The Face Of Mars

Another day, another planet.  My latest idea for planet paintings (to go with the ideas of random surrealness and Roman gods) is to think about features and properties of individual planets and how to turn these into creative ideas.  Today’s planet is Mars and I’d been thinking about the famous face on the Martian landscape that’s been photographed a few times by passing Terran satellites and looks like an alien construction but is really nothing special.  I’ve blown up the face to a huge size, so huge that it might have looked silly on a spherical planet, so I’ve turned Mars and its two moons into cubes.

I stared by drawing in all three bodies in two point perspective.  I didn’t want everything to look neat and tidy, so I put the nearest edges of the moons at non vertical angles.  I’m not sure what I was supposed to do with the vanishing points of the moons but in both cases I moved one up and one down, keeping then directly above and below Mars’ vanishing points while in all three cases keeping the line between the vanishing points perpendicular to the nearest edge.  I’ll have to check online what I was supposed to do at some point as I don’t have any books on perspective.

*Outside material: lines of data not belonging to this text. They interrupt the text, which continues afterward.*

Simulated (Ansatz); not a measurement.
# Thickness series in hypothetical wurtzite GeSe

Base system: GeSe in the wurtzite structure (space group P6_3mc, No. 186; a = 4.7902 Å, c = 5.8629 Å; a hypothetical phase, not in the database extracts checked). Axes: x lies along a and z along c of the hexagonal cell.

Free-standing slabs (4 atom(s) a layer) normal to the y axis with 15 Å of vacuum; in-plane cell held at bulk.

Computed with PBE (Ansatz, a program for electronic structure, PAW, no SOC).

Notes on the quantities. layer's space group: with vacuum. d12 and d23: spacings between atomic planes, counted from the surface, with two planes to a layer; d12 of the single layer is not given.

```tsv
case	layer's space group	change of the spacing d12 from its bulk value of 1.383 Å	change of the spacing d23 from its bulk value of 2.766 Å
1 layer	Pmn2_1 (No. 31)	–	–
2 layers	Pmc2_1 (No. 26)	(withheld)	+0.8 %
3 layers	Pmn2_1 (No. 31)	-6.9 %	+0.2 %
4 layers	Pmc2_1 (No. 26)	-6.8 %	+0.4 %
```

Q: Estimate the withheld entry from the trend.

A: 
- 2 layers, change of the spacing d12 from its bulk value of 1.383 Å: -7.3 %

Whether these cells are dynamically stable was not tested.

I went for the desert supergranulators today because of Mars’ red colour and supplemented them only with titanium white and white gouache at the end.
After getting a bit frustrated last week with how difficult it was to remove masking fluid from my current bottle, I decided to only spatter it over the paper for stars and to not bother protecting the three body shapes.  Being quite well behaved, convex shapes, it shouldn’t be too difficult to paint around them anyway.
As usual the sky background went down first.  I started with desert green and grey, the two dark colours in the set, but then also dropped in some of the yellow, orange and brown.  The green and grey that I mixed were quite watery and came out quite lightly valued.  The planets came out darker valued than the sky but, to be honest, I had no value plan in mind today and if the sky had come out darker I’d have made the planets lighter.
And then it was onto the planets.  I think all nine faces showing had at least three layers of paint on them.  I imagined light coming from the top left (as this matched the light source for the face photo I was using) so I tried to put four of the faces in shadow.  At some point I realised that the weird orientations of the bodies made them look like tumbling dice, so I encouraged this a little by dabbing in some crater marks to look like spots.
I had the most trouble with Mars itself.  Not the face (that worked our well) but with the dark side, where I tried to paint in shadowy shapes to suggest a crater that was in the same source photo as the face.  But somehow, while the shadows on the face worked perfectly, those on the shadowy side never succeeded in defining the crater.  So I removed most of the paint from that side and just made it shadowy.
I finished off with some titanium white and then white gouache to add some highlights on the top edges and on the face, and that was me done.
This one works for me and is up for sale.  The background sky is amazing – once again it’s the people at Schmincke who mix these paints that have to take credit for that.  The face works too, being right on that border of ambiguity between a face and some random shadows that look like a face.  Just as it should be.  If there’s anything wrong with this. It’s that there’s so much empty space, but that what it’s like out there.  I could claim to have captured the emptiness of space in this one.
Oh, and someone pointed out in Facebook that the sky background looks like the surface of Mars.  Which makes things even better.  This one can be interpreted in two ways: either as three celestial bodies in space or three dice on the surface of the planet.